It's no secret that our species has had a pretty big impact on the planet. But researchers have now found definitive evidence that humans have brought about a new geological epoch, in which our actions are the primary driving force on Earth. Welcome to the Anthropocene.
Scientists have been predicting that we've been living in this new epoch for years, however, it was generally assumed that the Anthropocene started as a result of the industrial revolution in the late 1700s. But after studying the environmental impact of humans over the past 50,000 years, researchers from the University College London in the UK have now not only confirmed that the new epoch is definitely here, they've also pinpointed that it started all the way back in 1610 - most likely as a result of Europeans colonising the Americas.
"The Anthropocene probably began when species jumped continents, starting when the Old World met the New," said Simon Lewis, the lead author of the team's paper which is published today in Nature. "We humans are now a geological power in our own right - as Earth-changing as a meteorite strike."
While that may not be a great thing for the environment, there's no denying it's a pretty impressive achievement. All of the planet's previous epochs started and finished due to huge physical changes such as meteorite strikes, sustained volcanic eruptions or the shifting of the continents. A single species bringing in a new geological epoch all on its own? Well, that's a really big deal.
In order to define a new epoch, there are two main criteria that need to be met. First, there needs to be documented long-lasting changes to Earth. Second, scientists need what is called a "golden spike" - a global environmental change found in natural material such as rocks, ice, or sediment from the ocean floor, that can be dated and pinpointed to a specific year.
After scouring the geological record, the team found only two years in the past 50,000 years that fit the second criteria - 1610 and 1964, when fallout from nuclear weapon tests drastically altered the planet. But the researchers ruled out 1964 as the start of a new epoch because, so far, nuclear weapons haven't triggered long-lasting, documented changes to the planet.
So what happened in 1610 that left a mark on the planet that was more significant than nuclear fallout? The 1610 golden spike came in the form of a dramatic drop in atmospheric CO2 levels captured in the Antarctic ice-core records. The researchers believe this drop was triggered by the arrival of Europeans in the Americas in 1492 - a shift that led to the introduction of smallpox and the death of around 50 million indigenous Americans within a few decades. This put an abrupt end to farming across the continent, and also allowed the Latin American forests to regrow and start sucking up carbon again, causing CO2 levels to decline between seven and 10 parts per million.
And, unlike the nuclear weapon tests of 1964, the colonisation of the Americas also caused documented long-term changes to Earth through global trade of products such as maize and inter-continental travel.
"Many historians regard agricultural imports into Europe from the vast new lands of the Americas, alongside the availability of coal, as the two essential precursors of the Industrial Revolution, which in turn unleashed further waves of global environmental changes," said Lewis in the release. Geologically, this boundary also marks Earth's last globally synchronous cool moment before the onset of the long-term global warmth of the Anthropocene."

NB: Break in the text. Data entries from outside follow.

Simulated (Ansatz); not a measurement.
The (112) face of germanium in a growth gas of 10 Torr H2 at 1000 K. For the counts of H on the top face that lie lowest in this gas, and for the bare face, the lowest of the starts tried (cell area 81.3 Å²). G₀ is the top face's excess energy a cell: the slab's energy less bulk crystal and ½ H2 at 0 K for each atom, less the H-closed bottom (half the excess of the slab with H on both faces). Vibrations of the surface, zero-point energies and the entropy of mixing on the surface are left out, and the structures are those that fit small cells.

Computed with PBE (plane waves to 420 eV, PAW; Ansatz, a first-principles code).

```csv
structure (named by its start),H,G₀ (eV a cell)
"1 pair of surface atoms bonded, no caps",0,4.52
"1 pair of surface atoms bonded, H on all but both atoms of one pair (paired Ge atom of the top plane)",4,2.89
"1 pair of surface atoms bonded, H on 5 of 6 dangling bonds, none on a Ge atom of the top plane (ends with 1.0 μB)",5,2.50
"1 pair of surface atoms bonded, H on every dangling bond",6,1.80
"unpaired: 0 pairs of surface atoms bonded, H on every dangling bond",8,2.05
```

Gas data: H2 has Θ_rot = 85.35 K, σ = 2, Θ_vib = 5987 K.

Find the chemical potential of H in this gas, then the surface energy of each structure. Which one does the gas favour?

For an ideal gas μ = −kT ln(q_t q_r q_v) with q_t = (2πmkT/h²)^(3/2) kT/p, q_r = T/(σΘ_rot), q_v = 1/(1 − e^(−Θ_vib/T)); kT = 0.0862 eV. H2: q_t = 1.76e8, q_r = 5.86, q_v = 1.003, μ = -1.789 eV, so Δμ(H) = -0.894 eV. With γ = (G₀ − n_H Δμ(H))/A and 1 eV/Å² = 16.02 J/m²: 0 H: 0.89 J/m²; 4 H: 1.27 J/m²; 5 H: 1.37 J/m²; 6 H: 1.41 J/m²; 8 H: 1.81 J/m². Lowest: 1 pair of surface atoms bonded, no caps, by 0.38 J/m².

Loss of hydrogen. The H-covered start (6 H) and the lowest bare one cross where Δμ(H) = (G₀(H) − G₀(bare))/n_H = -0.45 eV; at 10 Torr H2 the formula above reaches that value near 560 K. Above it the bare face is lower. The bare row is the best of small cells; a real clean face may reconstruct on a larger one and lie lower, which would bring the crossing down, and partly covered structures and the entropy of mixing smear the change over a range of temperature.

But although all the evidence required to announce a new epoch is there, the change isn't Facebook official as yet. Formally ratifying a new Anthropocene Epoch needs to be done by the International Union of Geological Sciences. But hopefully this new research will help them make up their mind.
"A more wide-spread recognition that human actions are driving far-reaching changes to the life-supporting infrastructure of Earth will have implications for our philosophical, social, economic and political views of our environment," said co-author of the study Mark Maslin in the release. "The first stage of solving our damaging relationship with our environment is recognising it."